Cairn, Tiredigan, Co. Monaghan
Co. Monaghan |
Cairns
On the rounded crest of a drumlin in Tiredigan, a low grassy mound sits in quiet anonymity, its origins largely unrecorded and its stones, if there ever were any visible ones, long since swallowed by turf and time.
A cairn, in its simplest form, is a deliberate accumulation of stones or earth raised over a burial or used as a landmark, and this one carries enough of the right shape to warrant the name, even if it now gives little away. What makes it slightly peculiar is that it appears on only one edition of the Ordnance Survey six-inch map, the 1907 printing, where it is marked in the gothic lettering conventionally reserved for antiquities and labelled simply as a "carn". Earlier and later maps apparently pass over it without comment.

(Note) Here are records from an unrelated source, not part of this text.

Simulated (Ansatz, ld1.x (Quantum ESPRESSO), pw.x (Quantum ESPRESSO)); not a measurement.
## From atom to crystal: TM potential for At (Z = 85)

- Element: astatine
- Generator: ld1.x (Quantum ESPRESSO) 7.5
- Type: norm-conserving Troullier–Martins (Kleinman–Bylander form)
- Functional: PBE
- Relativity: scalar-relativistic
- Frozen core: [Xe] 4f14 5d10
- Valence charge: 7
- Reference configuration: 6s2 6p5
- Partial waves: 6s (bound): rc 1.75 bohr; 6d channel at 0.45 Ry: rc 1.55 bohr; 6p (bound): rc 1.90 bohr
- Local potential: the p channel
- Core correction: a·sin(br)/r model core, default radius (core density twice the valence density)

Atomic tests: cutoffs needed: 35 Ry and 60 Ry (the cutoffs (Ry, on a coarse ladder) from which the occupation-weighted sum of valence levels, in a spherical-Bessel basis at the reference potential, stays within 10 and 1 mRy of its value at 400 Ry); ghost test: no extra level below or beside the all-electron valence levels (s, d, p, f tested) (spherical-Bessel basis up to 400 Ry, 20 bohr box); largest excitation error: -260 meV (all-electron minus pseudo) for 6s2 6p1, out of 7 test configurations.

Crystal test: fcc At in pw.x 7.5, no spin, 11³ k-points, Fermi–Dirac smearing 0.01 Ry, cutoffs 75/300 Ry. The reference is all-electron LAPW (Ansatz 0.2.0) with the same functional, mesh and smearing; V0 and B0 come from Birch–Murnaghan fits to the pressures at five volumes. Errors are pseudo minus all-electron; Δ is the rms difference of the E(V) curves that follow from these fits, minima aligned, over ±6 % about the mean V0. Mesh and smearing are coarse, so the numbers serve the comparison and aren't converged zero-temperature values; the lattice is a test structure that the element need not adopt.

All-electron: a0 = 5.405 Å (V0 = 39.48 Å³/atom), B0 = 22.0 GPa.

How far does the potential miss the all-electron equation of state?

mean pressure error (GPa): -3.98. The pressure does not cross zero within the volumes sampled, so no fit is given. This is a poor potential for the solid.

The mound itself measures roughly sixteen metres from northwest to southeast and seven and a half metres across, with a subrectangular outline and fairly steep sides on most of its perimeter. The northeast edge, where measurements were recorded, shows a kerb-like edge about half a metre wide and just under a metre high. The southwest side is less distinct, merging with a field wall that is notably broader than usual at its base, around one and a half metres wide, suggesting the boundary may have been built up using material from the cairn itself, or at least that the two features have become difficult to separate over time. A second field wall runs just to the north. No structural stones are visible anywhere on the surface, which makes definitive classification difficult; the mound could be prehistoric in origin, or it may have accumulated through agricultural clearance over many centuries, the drumlin top serving as a convenient dumping ground for gathered stones that have since sunk beneath the sod.